I am so afraid that my son will not have any friends. He has mild autism and is a little socially awkward with other kids. I was at the playground with him last week and one of the boys in his class told another kid (right in front of my son and me) that he did not like playing with my son and that he did not like him. He's only 3. I am almost in tears as I am typing this. I guess it is affecting me more than I thought. He is such a happy, sweet, smart and loving little boy. I hate to think of other kids being mean to him, especially if he doesn't pick up on it. I'm not sure who I would tell this to if I could, but it helps to say it here. To all the kids in my son's preschool class, be nice to him and give him a chance.

:hug:

It's going to be OK! I teach 3-year-olds, and they are works in progress, manners-wise! If your son's teachers are anything like me, they will be looking for who he does "mesh" with in class, and setting things up for him to form a friendship. (Kids don't need to be friends with every kid in class, just someone. :) )
 


To my sisters. Whether you believe it or not my adopted kids are mine just as much as my birth kids. They are family just as much as your kids are. Refusing to have them included in family photos is cruel.

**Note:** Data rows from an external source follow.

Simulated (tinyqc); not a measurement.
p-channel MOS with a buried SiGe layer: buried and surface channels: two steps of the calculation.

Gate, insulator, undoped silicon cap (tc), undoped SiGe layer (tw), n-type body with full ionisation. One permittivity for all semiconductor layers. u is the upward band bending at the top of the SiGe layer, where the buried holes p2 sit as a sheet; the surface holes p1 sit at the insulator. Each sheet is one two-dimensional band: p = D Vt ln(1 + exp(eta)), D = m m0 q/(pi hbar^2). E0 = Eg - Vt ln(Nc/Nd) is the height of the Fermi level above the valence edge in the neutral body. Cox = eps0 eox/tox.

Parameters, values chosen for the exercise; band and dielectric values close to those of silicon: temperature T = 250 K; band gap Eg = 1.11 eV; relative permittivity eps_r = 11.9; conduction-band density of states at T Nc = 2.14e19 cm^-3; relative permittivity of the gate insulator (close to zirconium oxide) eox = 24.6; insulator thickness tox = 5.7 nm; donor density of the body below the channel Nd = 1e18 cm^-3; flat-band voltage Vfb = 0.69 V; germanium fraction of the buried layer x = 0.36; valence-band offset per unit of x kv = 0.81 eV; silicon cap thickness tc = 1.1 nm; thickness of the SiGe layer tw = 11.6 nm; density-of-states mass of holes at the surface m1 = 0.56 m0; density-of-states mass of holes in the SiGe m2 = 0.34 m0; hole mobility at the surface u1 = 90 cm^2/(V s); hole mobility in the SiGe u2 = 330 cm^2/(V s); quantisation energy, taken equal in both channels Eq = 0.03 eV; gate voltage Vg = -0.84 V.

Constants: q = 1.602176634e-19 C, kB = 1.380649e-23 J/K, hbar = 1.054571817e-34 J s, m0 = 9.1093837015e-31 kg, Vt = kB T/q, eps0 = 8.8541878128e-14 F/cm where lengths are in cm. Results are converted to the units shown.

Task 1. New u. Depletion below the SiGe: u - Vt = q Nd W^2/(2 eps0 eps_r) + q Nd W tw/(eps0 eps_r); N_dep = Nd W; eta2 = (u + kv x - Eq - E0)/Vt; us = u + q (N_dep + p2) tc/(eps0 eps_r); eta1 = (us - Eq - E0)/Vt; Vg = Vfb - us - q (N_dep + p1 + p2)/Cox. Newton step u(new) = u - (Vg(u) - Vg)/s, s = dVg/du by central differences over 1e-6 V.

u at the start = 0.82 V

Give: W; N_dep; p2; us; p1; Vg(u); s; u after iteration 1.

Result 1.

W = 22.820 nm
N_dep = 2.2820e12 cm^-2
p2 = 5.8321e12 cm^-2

Wow. That hurts my heart to know someone would be so cruel. I can't understand what they could possibly believe is the proper justification for doing this.
 
I'm sorry.

I'm sorry for the way things turned out in the end. I'm sorry that I wasn't trustworthy enough for you to open up to me until the very end. I'm sorry I wasn't a better person. However, I must say thank you as well. If it wasn't for you I wouldn't have learned the things that I know now, I wouldn't have grown as a person. I wouldn't be who I am today.

And that time I said that I would never be happy? I was wrong.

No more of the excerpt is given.